Launcher sets up below EnvironmentVariables for each User Service to use:
- Used to locate itself during the whole Framework life cycle. So, they will not be changed after Migration or Restart.
EnvironmentVariable | Description |
---|---|
LAUNCHER_ADDRESS | |
FRAMEWORK_NAME | |
FRAMEWORK_VERSION | |
TASKROLE_NAME | |
TASK_INDEX | |
SERVICE_NAME | |
SERVICE_VERSION |
- Used to locate itself during a specific execution attempt. So, they will be changed to a different one after Migration or Restart.
EnvironmentVariable | Description |
---|---|
APP_ID | Framework's current associated Application ID. |
CONTAINER_ID | Task's current associated Container ID. |
- Used to get the assigned Resource, only set when corresponding feature is enabled.

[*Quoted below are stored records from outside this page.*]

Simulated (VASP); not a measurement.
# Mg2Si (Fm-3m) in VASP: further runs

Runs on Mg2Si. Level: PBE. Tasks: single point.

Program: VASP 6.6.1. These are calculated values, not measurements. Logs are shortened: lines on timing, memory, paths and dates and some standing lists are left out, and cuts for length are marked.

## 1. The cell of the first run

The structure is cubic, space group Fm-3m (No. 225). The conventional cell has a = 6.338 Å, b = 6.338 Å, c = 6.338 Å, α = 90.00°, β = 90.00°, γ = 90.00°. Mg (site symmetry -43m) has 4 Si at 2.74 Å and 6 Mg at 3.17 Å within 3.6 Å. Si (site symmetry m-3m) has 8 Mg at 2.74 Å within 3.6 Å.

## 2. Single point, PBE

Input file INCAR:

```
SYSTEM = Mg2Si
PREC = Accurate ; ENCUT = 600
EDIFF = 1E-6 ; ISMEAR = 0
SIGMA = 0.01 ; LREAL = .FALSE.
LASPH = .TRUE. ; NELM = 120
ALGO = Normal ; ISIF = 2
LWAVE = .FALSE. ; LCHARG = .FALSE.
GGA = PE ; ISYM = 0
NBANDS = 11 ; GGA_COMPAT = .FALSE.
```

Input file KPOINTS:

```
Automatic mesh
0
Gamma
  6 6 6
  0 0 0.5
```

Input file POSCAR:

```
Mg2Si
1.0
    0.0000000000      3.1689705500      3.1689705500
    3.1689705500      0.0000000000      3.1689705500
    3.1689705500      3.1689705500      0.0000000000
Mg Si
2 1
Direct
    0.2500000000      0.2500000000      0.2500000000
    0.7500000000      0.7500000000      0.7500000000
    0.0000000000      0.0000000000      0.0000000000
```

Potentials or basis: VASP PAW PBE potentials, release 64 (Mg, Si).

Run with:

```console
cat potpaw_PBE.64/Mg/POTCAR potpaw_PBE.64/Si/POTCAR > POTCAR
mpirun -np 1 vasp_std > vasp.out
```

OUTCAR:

EnvironmentVariable | Description |
---|---|
CONTAINER_IP | Only set when generateInstanceHostList is enabled. |
CONTAINER_GPUS | Only set when gpuNumber is greater than 0. It is a Number, each bit of this number represents a Gpu. for example, 3 represents gpu0 and gpu1 |
CONTAINER_PORTS | Only set when portDefinitions is set, the format is: portLabel1:port1,port2,port3;portLabel2:port4,port5,port6 |
You can check the all the defined ExitStatus by: ExitType, RetryPolicyDescriptor, RetryPolicyState, ExitDiagnostics.
Recipes:
- Your LauncherClient can depend on the ExitStatus Convention
- If your Service failed, the Service can optionally return the ExitCode of USER_APP_TRANSIENT_ERROR and USER_APP_NON_TRANSIENT_ERROR to help FancyRetryPolicy to identify your Service's TRANSIENT_NORMAL and NON_TRANSIENT ExitType. If neither ExitCode is returned, the Service is considered to exit due to UNKNOWN ExitType.
Framework ACL specifies which Users/Groups are able to access a specific FrameworkName, no matter the FrameworkName exists or not. So, essentially, it is the ACL for Users/Groups against FrameworkName's Namespace.
Framework ACL helps to:
- Avoid one User/Group to occupy the FrameworkName (by Add Framework) reserved for other User/Group.
- Avoid one User/Group to modify the Framework (by Update Framework) launched by other User/Group.
- No naming conflict among UserNames and GroupNames.
- UserNames and GroupNames satisfy regex ^[A-Za-z0-9\-._]{1,254}$.
Framework ACL is enabled iff the webServerAclEnable is true, check it by GET LauncherStatus.
- If it is disabled, any User/Group can Read and Write the whole namespace. We assume it is enabled for simplicity below.
- Administrator can always Read and Write the whole namespace, this fact will be omitted for simplicity below.
Namespace Privilege:
Namespace Write Privilege: Add or Update Framework in the Namespace
Namespace Read Privilege: Get Framework in the Namespace
Namespace Mechanism:
{Namespace}~(AnyName)
- It is pre-created, so no need to create the namespace in advance.
- All Users/Groups can Read the namespace.
- Initially, only the User named {Namespace} can Write the namespace. To grant the Write Privilege to more Users, see PUT AclConfiguration.
- Based on the Assumption and Namespace Mechanism, the suggested Usage Pattern for Users/Groups can be derived below.
User Usage Pattern:
The private namespace for the User named {UserName} is:
{UserName}~(AnyName)
- It is pre-created, so no need to create the namespace in advance.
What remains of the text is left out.